Not the best name to have when a murder charge comes against you
Posted by tigerpimpbot
Chairman of the Pool Board
Member since Nov 2011
66918 posts
Posted on 3/12/16 at 12:41 pm to
Barry Scheck still doing work
Posted by AndyJ
Member since Jul 2008
2754 posts
Posted on 3/12/16 at 12:47 pm to
quote:

Mr. Hatchett gave Ms. Carter money to buy crack


Jesus even retards with an IQ of 63 are into crack?
Posted by Capital Cajun
Over Yonder
Member since Aug 2007
5525 posts
Posted on 3/12/16 at 12:48 pm to
This happens far to often. If you really want to get pissed watch An Unreal Dream: The Michael Morton Story.

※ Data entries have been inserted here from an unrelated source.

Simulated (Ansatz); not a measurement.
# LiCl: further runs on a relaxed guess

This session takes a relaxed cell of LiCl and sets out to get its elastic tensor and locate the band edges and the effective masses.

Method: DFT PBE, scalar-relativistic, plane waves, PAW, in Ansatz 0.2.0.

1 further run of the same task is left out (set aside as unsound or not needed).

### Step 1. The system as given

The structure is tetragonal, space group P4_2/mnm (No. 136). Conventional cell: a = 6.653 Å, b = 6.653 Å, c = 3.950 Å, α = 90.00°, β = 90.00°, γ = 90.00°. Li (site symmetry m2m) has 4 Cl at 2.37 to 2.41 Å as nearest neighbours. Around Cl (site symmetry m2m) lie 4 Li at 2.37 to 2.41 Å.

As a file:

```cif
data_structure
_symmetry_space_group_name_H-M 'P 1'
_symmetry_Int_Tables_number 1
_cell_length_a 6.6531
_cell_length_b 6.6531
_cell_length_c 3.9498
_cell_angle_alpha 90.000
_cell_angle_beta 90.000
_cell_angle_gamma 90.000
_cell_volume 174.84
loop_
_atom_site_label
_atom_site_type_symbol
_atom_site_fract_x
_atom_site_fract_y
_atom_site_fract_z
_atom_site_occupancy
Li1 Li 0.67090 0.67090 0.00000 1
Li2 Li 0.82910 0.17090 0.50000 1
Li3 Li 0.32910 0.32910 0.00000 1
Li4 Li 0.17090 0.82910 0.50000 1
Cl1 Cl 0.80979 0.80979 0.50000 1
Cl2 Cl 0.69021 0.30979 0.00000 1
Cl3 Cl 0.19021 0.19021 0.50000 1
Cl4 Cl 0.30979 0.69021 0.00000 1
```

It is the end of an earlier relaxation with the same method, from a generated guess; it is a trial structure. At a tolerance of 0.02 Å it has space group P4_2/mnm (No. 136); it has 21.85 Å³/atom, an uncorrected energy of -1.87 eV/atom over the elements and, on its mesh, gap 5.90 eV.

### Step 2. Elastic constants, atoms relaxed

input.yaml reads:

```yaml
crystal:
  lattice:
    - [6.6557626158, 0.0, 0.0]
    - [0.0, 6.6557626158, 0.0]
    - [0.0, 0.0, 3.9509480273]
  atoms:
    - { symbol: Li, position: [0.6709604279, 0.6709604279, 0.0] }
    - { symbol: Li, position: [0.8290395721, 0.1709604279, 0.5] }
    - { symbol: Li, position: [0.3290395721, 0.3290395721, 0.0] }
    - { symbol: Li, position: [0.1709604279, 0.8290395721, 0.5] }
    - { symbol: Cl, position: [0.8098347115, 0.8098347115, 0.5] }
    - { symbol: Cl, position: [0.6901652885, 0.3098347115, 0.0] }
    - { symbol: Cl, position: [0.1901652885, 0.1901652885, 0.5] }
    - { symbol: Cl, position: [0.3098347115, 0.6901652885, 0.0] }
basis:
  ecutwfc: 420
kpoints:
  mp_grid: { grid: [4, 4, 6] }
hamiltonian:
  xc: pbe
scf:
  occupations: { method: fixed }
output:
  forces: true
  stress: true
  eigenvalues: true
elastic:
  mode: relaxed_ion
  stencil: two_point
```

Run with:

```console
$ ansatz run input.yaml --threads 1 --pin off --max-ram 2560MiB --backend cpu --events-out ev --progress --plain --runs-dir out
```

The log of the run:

DA's and police want to close a case and do all kinds of shady shite to get convictions.
Posted by russpot
alexandria
Member since Jul 2007
425 posts
Posted on 3/12/16 at 12:49 pm to
well he would have commited crimes anyway.
Posted by soccerfüt
Location: A Series of Tubes
Member since May 2013
65591 posts
Posted on 3/12/16 at 12:53 pm to
It was a hatchet job by the DA.
Posted by Mars duMorgue
Sunset Dist/SF
Member since Aug 2015
2816 posts
Posted on 3/12/16 at 1:26 pm to
If New York still had the death penalty this never would've happened: they guy would've been executed long ago and case would've have been buried with him.
Posted by bencoleman
RIP 7/19
Member since Feb 2009
37887 posts
Posted on 3/12/16 at 1:32 pm to
quote:

This happens far to often







Until prosecutors are held responsible they'll continue to put innocents in jail
Posted by biglego
Ask your mom where I been
Member since Nov 2007
76264 posts
Posted on 3/12/16 at 1:56 pm to
quote:

This happens far to often.

It does and it's the only reason I'm not in favor of the death penalty. There's simply zero reason the expect the government to be any more competent at criminal justice than it is at anything else.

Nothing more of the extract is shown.